Note that the above examples works with the sandbox environment, so make sure you execute the above command while in the sandbox shell!

There are a lot more options available with perf, for example, the --call-graph dwarf option, which would give you a call graph in the perf script output. See the perf documentation for more information.

One other interesting feature is that the perf data can be converted for use by the trace visualizer Trace Compass. This can be done using the --all --to-ctf option to the perf data convert tool.

bpftrace

bpftrace is a high-level tracing language based on eBPF, which can be used to script USDT probes. Here we will show a simple one-liner to display the USDT probes being hit. However, the script section below reference some more advanced bpftrace scripts.

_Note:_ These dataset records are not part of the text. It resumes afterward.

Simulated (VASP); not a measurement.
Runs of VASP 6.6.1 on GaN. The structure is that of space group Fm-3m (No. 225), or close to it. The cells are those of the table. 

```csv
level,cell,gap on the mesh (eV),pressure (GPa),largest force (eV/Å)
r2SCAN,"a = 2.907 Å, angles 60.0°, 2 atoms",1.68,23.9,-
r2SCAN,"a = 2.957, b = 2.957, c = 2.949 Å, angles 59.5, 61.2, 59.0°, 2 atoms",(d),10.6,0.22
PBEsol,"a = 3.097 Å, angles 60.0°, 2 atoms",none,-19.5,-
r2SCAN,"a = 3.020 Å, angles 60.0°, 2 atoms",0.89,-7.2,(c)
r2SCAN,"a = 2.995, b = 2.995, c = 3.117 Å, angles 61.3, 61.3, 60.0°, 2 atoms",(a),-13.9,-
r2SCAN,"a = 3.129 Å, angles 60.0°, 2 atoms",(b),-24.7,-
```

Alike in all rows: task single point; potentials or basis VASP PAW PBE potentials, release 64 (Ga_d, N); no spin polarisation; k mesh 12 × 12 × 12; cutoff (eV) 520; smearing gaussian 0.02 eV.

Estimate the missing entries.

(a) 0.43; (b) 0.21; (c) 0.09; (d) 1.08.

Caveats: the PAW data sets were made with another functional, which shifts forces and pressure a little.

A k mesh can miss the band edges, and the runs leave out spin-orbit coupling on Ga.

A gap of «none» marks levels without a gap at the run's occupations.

This is a simple bpftrace one-liner to show all main:* USDT probes

# bpftrace -p $(pidof ovs-vswitchd) -e \
    'usdt::main:* { printf("%s %u [%u] %u %s\n",
      comm, pid, cpu, elapsed, probe); }'
Attaching 2 probes...
ovs-vswitchd 8576 [11] 203833199 usdt:main:run_start
ovs-vswitchd 8576 [11] 204086854 usdt:main:poll_block
ovs-vswitchd 8576 [11] 221611985 usdt:main:run_start
ovs-vswitchd 8576 [11] 221892019 usdt:main:poll_block

bcc

The BPF Compiler Collection (BCC) is a set of tools and scripts that also use eBPF for tracing. The example below uses the trace tool to show the events while they are being generated

# /usr/share/bcc/tools/trace -T -p $(pidof ovs-vswitchd) \
    'u::main:run_start' 'u::main:poll_block'
TIME     PID     TID     COMM            FUNC
15:49:06 8576    8576    ovs-vswitchd    main:run_start
15:49:06 8576    8576    ovs-vswitchd    main:poll_block
15:49:06 8576    8576    ovs-vswitchd    main:run_start
15:49:06 8576    8576    ovs-vswitchd    main:poll_block
^C

Scripts

To not have to re-invent the wheel when trying to debug complex OVS issues, a set of scripts are provided in the source repository. They are located in the utilities/usdt-scripts/ directory, and each script contains detailed information on how they should be used, and what information they provide.

Available probes

The next sections describes all the available probes, their use case, and if used in any script, which one. Any new probes being added to OVS should get their own section. See the below “Adding your own probes” section for the used naming convention.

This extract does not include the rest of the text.